BY SHIVSHANKAR MENON
India-China relations require a fundamental reset and a new scholarly book provides a useful, if indirect, contribution to how we think about the relationship.
Amit Das Gupta and Lorenz Lüthi’s The Sino-Indian War of 1962: New Perspectives is a most topical and useful book for two reasons: For one, it revisits a topic that has been relatively neglected in recent Indian scholarship using archival and other material that have become available in the last two decades. With access to (some) Chinese and to Russian/Soviet archives, and to the archives and memoirs of actors in other states, it is now possible to widen the lens from speculation about Indian and Chinese motives, and to attempt a clearer picture of what led to the war, its international context and its aftermath.

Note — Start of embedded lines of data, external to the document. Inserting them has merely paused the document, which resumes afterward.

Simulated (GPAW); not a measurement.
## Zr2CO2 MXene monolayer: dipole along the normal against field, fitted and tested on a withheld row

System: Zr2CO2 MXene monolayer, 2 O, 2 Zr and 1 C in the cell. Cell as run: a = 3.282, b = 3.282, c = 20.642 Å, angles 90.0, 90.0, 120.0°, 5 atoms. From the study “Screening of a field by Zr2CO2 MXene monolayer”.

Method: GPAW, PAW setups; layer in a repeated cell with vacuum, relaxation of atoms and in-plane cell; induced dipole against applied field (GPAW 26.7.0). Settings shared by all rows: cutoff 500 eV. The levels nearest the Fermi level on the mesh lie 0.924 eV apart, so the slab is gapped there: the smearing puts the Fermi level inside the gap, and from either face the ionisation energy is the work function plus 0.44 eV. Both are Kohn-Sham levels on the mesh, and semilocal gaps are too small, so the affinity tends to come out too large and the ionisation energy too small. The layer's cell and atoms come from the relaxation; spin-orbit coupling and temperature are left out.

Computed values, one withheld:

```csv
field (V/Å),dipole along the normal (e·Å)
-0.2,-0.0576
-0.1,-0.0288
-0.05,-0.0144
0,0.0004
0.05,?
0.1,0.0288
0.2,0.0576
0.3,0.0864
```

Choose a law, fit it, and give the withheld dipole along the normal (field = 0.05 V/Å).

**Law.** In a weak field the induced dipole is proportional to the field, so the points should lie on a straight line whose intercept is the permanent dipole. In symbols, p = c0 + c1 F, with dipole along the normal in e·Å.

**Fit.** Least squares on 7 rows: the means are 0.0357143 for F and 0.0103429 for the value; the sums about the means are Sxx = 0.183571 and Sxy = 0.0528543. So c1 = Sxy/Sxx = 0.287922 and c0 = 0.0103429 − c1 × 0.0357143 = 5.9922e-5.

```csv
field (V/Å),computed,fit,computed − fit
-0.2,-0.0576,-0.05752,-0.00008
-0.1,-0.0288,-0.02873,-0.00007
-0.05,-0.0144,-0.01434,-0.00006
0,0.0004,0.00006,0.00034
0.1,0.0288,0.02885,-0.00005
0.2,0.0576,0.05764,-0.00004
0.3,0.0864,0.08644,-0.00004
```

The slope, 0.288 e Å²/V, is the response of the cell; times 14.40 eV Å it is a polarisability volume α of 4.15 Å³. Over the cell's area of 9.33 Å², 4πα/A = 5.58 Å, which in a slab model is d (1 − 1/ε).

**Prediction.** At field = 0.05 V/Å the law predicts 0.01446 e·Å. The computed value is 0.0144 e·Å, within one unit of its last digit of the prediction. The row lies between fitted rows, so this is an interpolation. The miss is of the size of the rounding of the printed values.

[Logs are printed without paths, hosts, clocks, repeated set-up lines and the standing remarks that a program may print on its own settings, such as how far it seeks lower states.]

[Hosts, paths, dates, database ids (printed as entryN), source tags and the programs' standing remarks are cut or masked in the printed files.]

The other reason is that it helps us to understand better how such a brief and limited conflict, in the military sense, had such immense political and other consequences.
As we know, the political after-life of the conflict, and its continuing effect on Indian thinking and behaviour, has only now begun to be studied and analysed. By getting an international group of younger scholars to examine various aspects of the war and its effects, the editors have done us and scholarship on the war a great service. Coming when India-China relations are in flux and require a fundamental reset – indeed when world politics itself is undergoing a fundamental reset – this is a useful, if indirect, contribution to how we think about India-China’s relationship, which arguably could be the one that most affects our nation’s success in transforming itself.